In doing so, I’m going to places that I won’t have been for a long time and re-discovering some long-lost tracks, many of which I think are worthy of sharing with you. The idea however, will only be to draw attention to singers/bands not featured here before (in as much they’re not listed in the big index on the right hand side). It’ll be an alphabetical run-through and most likely be an occasional feature as I don’t know as and when I’ll ne in tidy-up mode. But I have finished off the first letter of the alphabet….

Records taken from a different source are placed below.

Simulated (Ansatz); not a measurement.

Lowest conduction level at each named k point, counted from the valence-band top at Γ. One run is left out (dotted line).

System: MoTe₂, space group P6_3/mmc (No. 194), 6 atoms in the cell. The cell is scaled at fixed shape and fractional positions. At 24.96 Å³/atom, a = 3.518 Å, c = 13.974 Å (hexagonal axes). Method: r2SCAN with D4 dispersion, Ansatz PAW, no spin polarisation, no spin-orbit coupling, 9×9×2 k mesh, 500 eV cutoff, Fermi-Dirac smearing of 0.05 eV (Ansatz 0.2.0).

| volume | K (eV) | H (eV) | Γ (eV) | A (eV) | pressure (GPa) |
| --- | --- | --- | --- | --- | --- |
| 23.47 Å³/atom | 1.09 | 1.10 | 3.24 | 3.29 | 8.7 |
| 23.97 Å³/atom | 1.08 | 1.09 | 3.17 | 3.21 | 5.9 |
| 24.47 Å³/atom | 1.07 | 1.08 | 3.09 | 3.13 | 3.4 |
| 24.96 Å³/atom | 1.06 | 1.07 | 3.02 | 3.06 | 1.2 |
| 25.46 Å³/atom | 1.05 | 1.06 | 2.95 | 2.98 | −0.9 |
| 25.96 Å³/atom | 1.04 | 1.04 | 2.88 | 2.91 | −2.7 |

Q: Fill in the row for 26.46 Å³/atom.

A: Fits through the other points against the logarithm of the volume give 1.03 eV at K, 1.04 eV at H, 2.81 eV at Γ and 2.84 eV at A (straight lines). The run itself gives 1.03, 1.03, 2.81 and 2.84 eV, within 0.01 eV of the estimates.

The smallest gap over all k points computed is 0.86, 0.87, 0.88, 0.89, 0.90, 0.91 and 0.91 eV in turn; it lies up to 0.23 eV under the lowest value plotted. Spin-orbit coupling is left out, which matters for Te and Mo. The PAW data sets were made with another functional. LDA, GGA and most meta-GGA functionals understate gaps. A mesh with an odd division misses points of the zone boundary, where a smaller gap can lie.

mp3 : Airport Girl – Striking Out On Your Own

An example here of a band I only discovered via the internet, back in the days when I had time to scour round into all sorts of nooks and crannies in the days before I developed a fetish for blogging.  If you like your pop to have an indie-bent to it – and by that I mean the sort of fragile almost twee variety, then Airport Girl will tick your boxes. They burst onto the scene back in the very late 90s, releasing a handful of singles/EPs and one album on various indie labels of note, but particularly Fortuna Pop, before disappearing for a while and coming back in 2007 with an album called Slow Light, which is where I picked up on them.  The featured track however, dates back to 2000 and is a b-side.  It’s the greatest example of Bellshill-pop (BMX Bandits etc) to not come from that particular location.

mp3 : Alexi Murdoch – Song For You

I’m astonished that I’ve never included Alexi Murdoch here before – he was certainly on the old blog a fair few times.

Born in London in 1973 to a Greek father and Scottish-French mother, he lived in Greece until he was ten, when his family moved back to Britain, settling in Scotland. In 1992, he moved to America to study and it was on the west coast, in and around Los Angeles, that he began to build a reputation as a singer-songwriter of some note. He hasn’t been the most prolific of artists – one EP and two albums between 2002-2011, but it has all been of the very highest quality, The track above is from the 2006 album Time Without Consequence, but a version was originally on the 2002 EP Four Songs.

mp3 : Au Revoir Simone – Sad Song

Some low-fo electronic-pop courtesy of a Brooklyn-based female trio who, for a time on the mid-noughties, were top of the hipster’s lists of bands to latch onto. I’ve one album and one single from Au Revoir Simone in the collection – I didn’t quite get what all the fuss was about, but the featured track, from the 2007 LP The Bird Of Music is pleasant enough

mp3 : The Assembly – Never Never (12″)

After enjoying success with Depeche Mode and Yazoo, the synth-pop genius that is Vince Clarke decided he wanted to collaborate with singers on a one-ff basis under the moniker of The Assembly. First up was Feargal Sharkey, formerly of The Undertones, and the electro-ballad was a smash in the UK hitting #4 in late 1983 and showing a side to Sharkey that few imagined possible. There was no follow-up single from The Assembly, and after a one-off effort with Paul Quinn flopped, Clarke turned back to being part of a band, forming the hugely popular Erasure.

mp3 : The Arrogants – Shellshock

One of my worst habits is downloading covers of songs that I have in the collection but failing to pay much attention to who is doing the cover or where it’s from. This is an incredibly good and unexpected cover of the New Order song in that it’s stripped right down and turned into a near acoustic ballad with a lovely female vocal. Totally different from the original. Turns out The Arrogants were an American band who were around for a while at the turn of the century and this was recorded for an album of re-interpreted songs from the soundtrack to Pretty In Pink.

Hopefully today’s selections offer up something for everyone.